Large Image Datasets Today Are a Mess

Introducing a new free tool for curating image datasets at scale.

By Amir Alush, Danny Bickson, Ben Lorica.


Visual data management systems are lacking in all aspects: storage, quality (deduplication, anomaly detection), search, analytics and visualization. As a consequence, companies and researchers are losing product reliability, working hours, wasted storage, compute and most importantly, the ability to unlock the full potential of their data.  To start addressing this we analyzed numerous state-of-the-art computer vision datasets and found that common problems such as corrupted images, outliers, wrong labels, and duplicated images can reach a level of up to 46%! 
As a first step in solving this problem, we introduce a simple new tool that quickly and accurately detects ALL outliers and duplicates in your dataset. Meet fastdup.
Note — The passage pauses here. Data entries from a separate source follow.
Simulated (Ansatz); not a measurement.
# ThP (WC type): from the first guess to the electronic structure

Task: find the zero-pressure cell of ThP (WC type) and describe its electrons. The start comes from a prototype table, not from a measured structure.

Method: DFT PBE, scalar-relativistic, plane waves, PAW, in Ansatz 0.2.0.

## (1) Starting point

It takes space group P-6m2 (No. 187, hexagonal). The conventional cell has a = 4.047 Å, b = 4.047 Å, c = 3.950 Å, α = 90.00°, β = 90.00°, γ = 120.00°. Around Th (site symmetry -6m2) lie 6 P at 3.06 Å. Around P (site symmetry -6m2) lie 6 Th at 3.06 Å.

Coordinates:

A decade after deep learning systems first topped key computer vision (CV) benchmarks, computer vision applications and use cases can be found across all sectors. Many novel use cases are emerging, for example autonomous vehicles, 3D reconstruction of homes from images, robots that perform many different tasks, etc. Globally, there are over 250,000 people in the private sector who list computer vision skills or tools on their Linkedin profiles.

The rise of visual sensors and the availability of AI models that can unlock visual data, have led to an explosion in demand for CV talent and applications. Nevertheless, computer vision applications are still in their infancy. While many companies are collecting visual data, much of that data has yet to be properly utilized or analyzed due to a lack of access to tools and a skills gap.

Figure 1: Visual data by the numbers.

We’ve spent the last decade building AI models for computer vision applications in manufacturing, automotive and consumer applications. Tools for building models now include high-level libraries (TensorFlow, PyTorch), model hubs (Model Zoo, TensorFlow Hub), and low-code tools (Matroid). In contrast, we believe most tools for storing, analyzing, navigating, and managing visual data still lack features essential for computer vision projects.  

In order to understand challenges facing teams tasked with building CV applications and products, we met with leaders at over 120 companies. Our research yielded a few key findings. First, around 90% of the companies work with image data (vs. video data). Even when raw data is in video format, teams still work with images due to the complexity of handling videos at scale. Second, Around 60% of the companies work in the cloud (mostly AWS).  Almost all of the teams we spoke with wrote their own custom tools for handling images, including storage, indexing, retrieval, visualization, and debugging. Everyone agrees that there are not enough systems tools for managing and using visual data.

Figure 2: Common challenges faced during computer vision projects.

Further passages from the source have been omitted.